This week's blog entries: and what do you do?
What your clients actually do, and a very green crisis in this week’s round up of the blogs
What your clients actually do, and a very green crisis in this week’s round up of the blogs
Personal service
At a business networking event recently I met Christopher Higenbottam. I
asked what he did and he told me he is an architect.
After a few minutes I think I asked him whether there was anything specific
that distinguished his practice from that of other architects I might know. And
it’s an important one for professional advisers (especially accountants) to be
able to answer convincingly.
Most professionals, in my experience, fall back onto the hackneyed standbys.
They often talk about offering a ‘personal service’ (sometimes they even seem to
believe that this is special, just like all of the other accountants, lawyers,
surveyors who say the same thing).
Other common replies, that also fail to make the adviser memorable or
distinctive focus on other intangible service elements.
When I ask the question it’s because I want to know what to listen out for
when talking to
people who might need the person’s services.
If I’m not a potential consumer of the services myself I want to know why I
should remember and recommend that person rather than any of the other
accountants, lawyers, surveyors I have met.

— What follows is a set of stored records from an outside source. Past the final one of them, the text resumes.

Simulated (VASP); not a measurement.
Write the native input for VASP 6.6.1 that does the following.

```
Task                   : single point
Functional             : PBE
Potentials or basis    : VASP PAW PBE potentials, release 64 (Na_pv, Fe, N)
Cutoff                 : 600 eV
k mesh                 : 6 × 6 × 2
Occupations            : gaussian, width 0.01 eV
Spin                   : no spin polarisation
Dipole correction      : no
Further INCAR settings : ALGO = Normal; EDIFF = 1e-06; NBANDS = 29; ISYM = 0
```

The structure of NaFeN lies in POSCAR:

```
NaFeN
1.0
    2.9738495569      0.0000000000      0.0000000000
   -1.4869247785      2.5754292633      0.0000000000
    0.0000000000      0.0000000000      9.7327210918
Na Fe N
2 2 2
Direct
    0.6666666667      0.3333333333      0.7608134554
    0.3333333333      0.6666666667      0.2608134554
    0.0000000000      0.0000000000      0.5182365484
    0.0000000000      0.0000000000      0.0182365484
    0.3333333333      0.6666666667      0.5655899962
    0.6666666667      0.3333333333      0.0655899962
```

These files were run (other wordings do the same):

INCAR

Mark Lee, chairman, Tax Advice Network
bookmarklee.wordpress.com
A very green crisis
The most interesting potential repercussion of the market crisis (or
correction, depending on your point of view) is for the environmental
performance of the wider economy.
It is truly remarkable how quickly business leaders and commentators have
realised the opportunity the problems in the City and Wall Street now present
for the low carbon economy.
As Paul Dickinson of the Carbon Disclosure Project explains, the cause of the
current crisis can be found in a failure to properly assess risk and an absence
of adequate oversight and regulation.
These are the exact same causes of the climate crisis and an increased focus
on these concepts can only draw attention to the need for more concerted action
on carbon emissions.
The letter to the Prime Minister from the Corporate Leaders Group on Climate
Change, underlines the extent to which this realisation has dawned on many
business leaders, with them calling explicitly for more environmental regulation
and a massive expansion in public sector spending on green projects as part of a
coordinated effort to stimulate a flagging economy.